1.) Do your research. If you're buying a car or a house, price comparing will get you ahead before you start negotiating.
"There really is no excuse for spending a couple of minutes even, because again, it's the two parts -- you actually do learn more, and it helps you really understand what is the market. But the second piece is, it makes you more confident, and really not enough can be said about the latter," said Lares.
2.) If a price drop isn't possible, add value to your purchase. For instance, here's what you can do for a hotel stay:
"The rate is $150 a night. It's unlikely they're just going to drop the rate down to $100. That's because corporate policy doesn't allow them to do that. But it's much more likely, for example, there you can ask for a free upgrade to a better room. So rather than looking at the street, you can look at the lake or the ocean. Or you can ask for free breakfast, or better internet," Lares said.
3.) If you're negotiating your work salary, aim high!
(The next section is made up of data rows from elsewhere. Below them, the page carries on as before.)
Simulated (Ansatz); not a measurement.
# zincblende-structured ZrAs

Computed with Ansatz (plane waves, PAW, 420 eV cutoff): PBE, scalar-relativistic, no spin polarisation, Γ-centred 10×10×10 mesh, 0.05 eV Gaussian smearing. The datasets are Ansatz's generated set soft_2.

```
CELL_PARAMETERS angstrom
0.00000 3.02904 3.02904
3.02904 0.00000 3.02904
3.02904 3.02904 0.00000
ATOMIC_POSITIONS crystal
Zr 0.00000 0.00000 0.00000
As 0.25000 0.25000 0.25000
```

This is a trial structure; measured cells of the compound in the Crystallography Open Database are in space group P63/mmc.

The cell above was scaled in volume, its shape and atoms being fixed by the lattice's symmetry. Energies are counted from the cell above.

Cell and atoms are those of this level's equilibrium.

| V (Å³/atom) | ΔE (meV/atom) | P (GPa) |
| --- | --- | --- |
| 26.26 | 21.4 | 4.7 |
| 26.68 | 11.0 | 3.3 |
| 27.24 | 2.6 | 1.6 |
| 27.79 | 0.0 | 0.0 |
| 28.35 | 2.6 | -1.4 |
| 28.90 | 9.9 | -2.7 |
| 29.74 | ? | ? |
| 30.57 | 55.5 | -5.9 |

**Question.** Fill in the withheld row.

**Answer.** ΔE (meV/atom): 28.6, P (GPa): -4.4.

"All too often we negotiate with ourselves before we get there. Aiming as high as you can reasonably with precedent. Because if you don't have precedence, if you don't have something to defend it, you certainly are not going to be confident, which would then erode the probability of that happening," he explained.
4.) Script out what you want to say before you get to the bargaining table.
"That gets you to go through the negotiations once sort of in your head. So by the time you get to the actual negotiation, you feel like you've done it already," Lares said.
"If you're being too aggressive, [that] can damage relationships, but if you script it out, there's no reason it should get there," he added.